How to Merge SOEP Data in Stata

This example focuses on merging one or more datasets for further analysis. In general, there are several ways to combine datasets:

  • add some extra characteristics to observations using the merge command

  • add some extra observations using the append command

  • create all pair combinations within the groups using the joinby command

In this chapter we will deal with the commands merge and joinby.

Merging two datasets requires that both have at least one variable in common (either string or numeric). This is called the key variable (for moreg information see Dataset Identifiers). Make sure that the key variables have the same notation and the same name (e.g. Person ID etc.), otherwise we will receive an error message. Examine each dataset separately before merging them. Make sure that you use all possible key variables. Depending on the data format, SOEP datasets usually have one or two key variables which can be found in the section Tracking Data in the column identifier (ID).

merge steps

Basically, for the merge you need three steps.

  • Open the desired dataset which is called the master dataset.

  • Add the second dataset which is called the using dataset.

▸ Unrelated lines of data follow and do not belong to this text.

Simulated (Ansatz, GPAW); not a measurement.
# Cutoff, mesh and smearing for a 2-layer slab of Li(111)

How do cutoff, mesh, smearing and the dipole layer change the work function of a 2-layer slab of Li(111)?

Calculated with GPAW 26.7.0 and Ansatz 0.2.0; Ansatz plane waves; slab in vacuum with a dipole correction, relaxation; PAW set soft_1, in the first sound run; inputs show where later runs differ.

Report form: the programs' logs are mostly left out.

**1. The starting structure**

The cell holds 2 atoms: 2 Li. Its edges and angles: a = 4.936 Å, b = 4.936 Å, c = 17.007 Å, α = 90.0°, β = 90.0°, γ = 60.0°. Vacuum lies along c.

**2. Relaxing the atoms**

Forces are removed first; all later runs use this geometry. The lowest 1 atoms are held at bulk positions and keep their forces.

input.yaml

  • Save the new generated dataset.

Type help merge in the STATA command line for details.

types of merges

There are three types of match merges that we frequently use.

merge 1:1

With the one-to-one merge, one observation from one dataset is matched to one observation in the other dataset. Therefore, the data are at the same level of analysis e.g. individuals to individuals. Use a unique key variable in both the master and the using datasets to merge files. Use isid in the STATA command line to find out if a variable is unique.

merge 1:m or merge m:1

In one-to-many and many-to-one merges, one observation from one dataset is matched to many observations in the other dataset. If the master dataset has many observations to match with the single observation in the using dataset, we use m:1; or we use 1:m if it is the using dataset that has many to match. e.g. households to individuals or individuals to households. One-to-many or many-to-one merges are most frequently met when dealing with hierarchical data.

_merge

After the merge the variable _merge will be automatically created. It tells us how the observations have been matched. Usually, the _merge variable has three values:

  • _merge == 1, observation appeared in the master file only

  • _merge == 2, observation appeared in the using file only

  • _merge == 3, observation appeared in both files

The _merge variable must be dropped or renamed before we perform the next merge.

1:1 merge - one-to-one on key variables

Compare the life satisfaction of young people between 16 and 17 years old, who were born in the German Federal States of Berlin and Hamburg.

Create an exercise path with four subfolders:

../_images/uebungspfade.png

Example:

  • H:/material/exercises/do

  • H:/material/exercises/log

  • H:/material/exercises/output

  • H:/material/exercises/temp

Open an empty do-file and define your paths with globals. Globals are useful to import and export data.

1global AVZ "H:/Merge-Übung/"
2global MY_IN_PATH "//hume/rdc-prod/distribution/soep-core/soep.v37/eu/Stata/"
3global MY_DO_FILES "$AVZ/do/"
4global MY_LOG_OUT "$AVZ/log/"
5global MY_OUT_DATA "$AVZ/output/"
6global MY_OUT_TEMP "$AVZ/temp/" 

First, open the desired master dataset PPATHL.

Attention

As a master data set, one uses the PPATHL or HPATHL Tracking File. The PPATHL dataset contains information on all individuals who have ever lived in a SOEP household at the point in time of a survey. The HPATHL dataset contains information on all households that have ever participated in the SOEP survey at any point in time. For more information about the data structure, see Datasets SOEP-Core .

Merge the using dataset jugendl.

Both datasets have the same level of analysis - individuals to individuals. To be able to merge both datasets, you need two identifiers to make a row in a dataset unique: pid and syear. The variable pid is the unchangeable person number. The variable syear is the year of the survey.

1use "${MY_IN_PATH}ppathl.dta", clear
2merge 1:1 pid syear using "${MY_IN_PATH}jugendl.dta"
../_images/pic1.png

In the next step keep only the observations that are found in both datasets (_merge ==3). Delete the newly generated variable _merge.

1keep if _merge==3
2drop _merge

To answer the question we look at the variable migback, which gives the information wether an indivudual has a migration background or not. In this case we are looking for individuals who have no or an indirect migration background because the both groups were born in Germany.

1tab migback
../_images/pic2.png

We need the values 1 and 3 for the further evaluation.

Then we look at the variable that has information about the birthplace (German Federal States). Limit the variable to the individuals who have no or an indirect migration background.

1tab birthregion if migback==1 | migback==3
../_images/pic3.png

Now we know that Berlin has the value 11 and Hamburg has the value 2.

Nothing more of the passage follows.